The series addresses both mass and individual scenarios around the social conventions and evolutionary processes that define patterns of behavior in contemporary society. Photography goes through digital post-processing to unveil the fragmentation and dissolving of representation and any attempt to clearly identify one with an image.
The photographer took pictures of a person in different positions against a dark background only to then fragment the image into and along its vertical pixel lines. ‘By choosing every fifth or tenth pixel line the cut out person becomes kind of transparent and makes it possible to shift several cut-outs into each other,’ says Thiemo Kloss. This separation from reality is an abstraction of identity that emphasizes patterns and removes representation from its existing context to bring out into sharp relief the dozens of single and particular images that make up a representation. The fragmentation of this anonymous person is at the same time a study of behavior patterns, a photographic interpretation of contemporary memes, and a description of how freedom and self-determination adopt and conform to computer-driven codes that influence gestures, movements and our ability to grasp and appropriate reality.

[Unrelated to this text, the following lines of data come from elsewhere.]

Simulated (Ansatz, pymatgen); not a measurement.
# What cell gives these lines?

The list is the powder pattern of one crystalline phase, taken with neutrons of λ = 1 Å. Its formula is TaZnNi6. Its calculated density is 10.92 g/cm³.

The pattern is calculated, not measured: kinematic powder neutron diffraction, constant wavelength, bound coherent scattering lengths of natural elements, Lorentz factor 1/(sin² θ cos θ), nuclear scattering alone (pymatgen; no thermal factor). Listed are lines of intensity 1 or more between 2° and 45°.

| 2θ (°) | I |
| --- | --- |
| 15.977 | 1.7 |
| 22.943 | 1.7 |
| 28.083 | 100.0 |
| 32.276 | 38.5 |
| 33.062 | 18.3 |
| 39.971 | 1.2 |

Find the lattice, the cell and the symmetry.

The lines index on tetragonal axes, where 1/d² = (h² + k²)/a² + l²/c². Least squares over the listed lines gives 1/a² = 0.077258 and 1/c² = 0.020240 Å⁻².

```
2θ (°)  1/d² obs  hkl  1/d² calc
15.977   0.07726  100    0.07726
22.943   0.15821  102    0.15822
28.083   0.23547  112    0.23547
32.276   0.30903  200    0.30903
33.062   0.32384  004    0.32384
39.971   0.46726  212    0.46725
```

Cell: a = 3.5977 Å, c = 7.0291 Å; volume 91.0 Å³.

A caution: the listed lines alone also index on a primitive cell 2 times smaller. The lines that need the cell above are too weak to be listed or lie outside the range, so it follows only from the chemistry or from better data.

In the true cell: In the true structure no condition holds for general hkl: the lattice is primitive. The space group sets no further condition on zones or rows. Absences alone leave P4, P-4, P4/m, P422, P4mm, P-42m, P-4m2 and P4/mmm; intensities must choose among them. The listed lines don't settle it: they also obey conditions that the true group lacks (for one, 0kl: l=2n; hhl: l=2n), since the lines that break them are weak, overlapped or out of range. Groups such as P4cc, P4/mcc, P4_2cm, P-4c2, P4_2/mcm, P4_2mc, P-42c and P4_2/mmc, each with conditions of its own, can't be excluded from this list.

Unlike the photographer’s previous series, White Rooms, where the compression of several sequences of movement into one single image makes reference to the idea of a “Decisive Moment” and the synchrony of modern society, the opportune moment here lies precisely in the asynchrony of fragments and their dislocation. For it is worth reminding here that while chronos designated the sequential time for the Greeks, the opportune and decisive moment, kairos, is actually a time lapse where actions happen and gestures take place in the indeterminacy of moments. It is this qualitative and permanent nature of time that the fragments unveil, thus also questioning photography today. From this perspective, the Dark Blue series could be seen as reflecting an already digital state of the image where the photographic lens captures and investigates the distance between a person and his/her representation, an interfacing photographic in-between. Through digital post-processing, the image is stressed to unveil the very moment of fragmentation, without any clear distinction between figure and ground, thus raising questions around the many possible redefinitions of photography.
Text by Sabin Bors / October 2, 2014.